Who among us believes they are drowning in multimedia content, with way more stuff to watch than they could ever possibly manage without breaking the space/time continuum? You do, I do, we all do. To make matters worse, along comes the Sydney film festival with, as usual, a prodigious array of cinematic delights – and we wouldn’t have it any other way. Here are 10 things to see and do at this year’s festival.
1. She Who Must Be Loved
Director: Erica Glynn / Country: Australia
I was fortunate enough to be in the audience last year at the world premiere in Adelaide of She Who Must Be Loved, director Erica Glynn’s affecting documentary about her mother Freda, a highly influential figure in the Australian media landscape. It was a wonderful experience: the film was excellent and the energy in the room warm and inviting, thanks in no small measure to the presence of Freda herself. She and Erica will be guests of the Sydney film festival too.
2. The Dead Don’t Die
Director: Jim Jarmusch / Country: USA
The name of director Jim Jarmusch alone is a drawcard. Add “Bill Murray, Chloë Sevigny and Adam Driver” and “zombie movie” and you have a film that, one hopes, approaches genre tropes in a distinctively offbeat, grungy, Jarmuschian way – like the director’s sumptuously styled 2013 vampire film, Only Lovers Left Alive.
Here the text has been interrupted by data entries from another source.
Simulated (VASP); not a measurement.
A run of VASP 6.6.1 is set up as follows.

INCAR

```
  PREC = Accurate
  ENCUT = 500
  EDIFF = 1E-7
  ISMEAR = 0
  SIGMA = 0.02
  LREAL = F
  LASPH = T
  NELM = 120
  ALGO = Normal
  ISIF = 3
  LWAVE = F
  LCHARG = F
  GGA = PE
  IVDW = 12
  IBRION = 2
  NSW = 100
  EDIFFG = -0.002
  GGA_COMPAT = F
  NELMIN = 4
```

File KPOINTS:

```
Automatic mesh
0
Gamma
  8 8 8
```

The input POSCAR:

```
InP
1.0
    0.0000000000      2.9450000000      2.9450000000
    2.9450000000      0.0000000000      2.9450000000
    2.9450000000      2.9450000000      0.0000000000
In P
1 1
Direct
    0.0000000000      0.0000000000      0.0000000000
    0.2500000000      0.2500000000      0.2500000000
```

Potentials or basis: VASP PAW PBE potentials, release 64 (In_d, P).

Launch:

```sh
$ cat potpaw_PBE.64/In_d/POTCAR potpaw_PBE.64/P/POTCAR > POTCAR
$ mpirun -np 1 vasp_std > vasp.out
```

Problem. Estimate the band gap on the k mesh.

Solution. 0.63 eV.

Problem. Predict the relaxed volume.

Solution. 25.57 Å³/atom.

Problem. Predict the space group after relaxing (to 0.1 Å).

3. Agnès Varda retrospective
Agnès Varda is one of the two greatest directors of the French New Wave (the other being Jean-Luc Godard). The legendary film-maker, whose career began in the 1950s, passed away in March this year, aged 90, working right up to the end. Her final film – the autobiographical Varda by Agnès – is on the SFF program, as is a retrospective of her work. If you’re new to Varda and looking for somewhere to start, maybe go with Cléo From 5 to 7 – a masterpiece every bit as fresh and spunky as it would have been when first screened in 1962.
4. Gorge on music documentaries
This year there’s a veritable surfeit of docos about legendary musicians. Concert movies include the highly anticipated Amazing Grace, featuring never-before-seen footage from a 1972 Aretha Franklin concert, and Rolling Thunder Revue: A Bob Dylan Story by Martin Scorsese, which charts Dylan’s 1975 tour – with new interviews from the media-shy troubadour. Films in the bio-doc mould include Mystify: Michael Hutchence and Miles Davis: Birth of the Cool.
5. Judy and Punch
Director: Mirrah Foulkes / Country: Australia
Mia Wasikowska and Damon Herriman (who plays Charles Manson in Quentin Tarantino’s next movie, Once Upon a Time in Hollywood) star in this live-action reworking of the old British puppet show. Helmed by Australian actor-cum-writer/director Mirrah Foulkes, Judy and Punch is one of 12 titles in competition for the Sydney film prize. Also in competition is another local film, Hearts and Bones, featuring national treasure Hugo Weaving as a war photographer with a habit of embarking on dangerous overseas assignments.
6. Parasite
Director: Bong Joon-ho / Country: South Korea
New films from the great South Korean director Bong Joon-ho are always exciting . Recently moving from post-apocalyptic sci-fi (Snowpiercer) to wacky environmentalism (Okja), his new film Parasite sounds more modest: a thriller about a working-class family who become obsessed with another family. It will compete for the Palme d’Or at this month’s Cannes film festival.
7. Attend a talk with RJ Mitte about authenticity in film
Anyone who has watched the great television crime opus Breaking Bad(which should be mandatory viewing) knows RJ Mitte as Walter White Jr. The actor, who has cerebral palsy, will discuss the importance of authenticity in film with relation to screen portrayals of people who have disabilities. His new film is also on the program: an Australian romcom called Standing Up for Sunny.
8. The Final Quarter
Director: Ian Darling / Country: Australia
Legendary footballer Adam Goodes was a high-profile victim of racism, belonging to a league with – to put it generously – a patchy record when it comes to addressing such matters. The Final Quarter pledges to revisit key moments in Goodes’ final sporting years. It was constructed entirely using archival footage, suggesting an essay-like style in the mould of Senna or Amy.
9. Ladyworld
Director: Amanda Kramer / Country: US
Dubbed as a feminist reworking of Lord of the Flies, the directorial debut of Amanda Kramer is a low-budget thriller set in a house after an earthquake. It is described in the Sydney film festival program as “aesthetically very ‘now’”. But what does that even mean? When I read the words “aesthetically very now” I think, unfortunately, of Jared Leto holding his own head.
10. Anthropocene: the Human Epoch
Directors: Jennifer Baichwal, Nicholas de Pencier, Edward Burtynsky / Country: Canada
There has never been a more important time to reconsider the impact human beings have on Earth. Working from the horrifying vantage point that the planet is in the middle of a sixth great extinction, co-directors Jennifer Baichwal, Nicholas de Pencier and Edward Burtynsky travel the world to examine the devastating effect the human race has on the natural environment.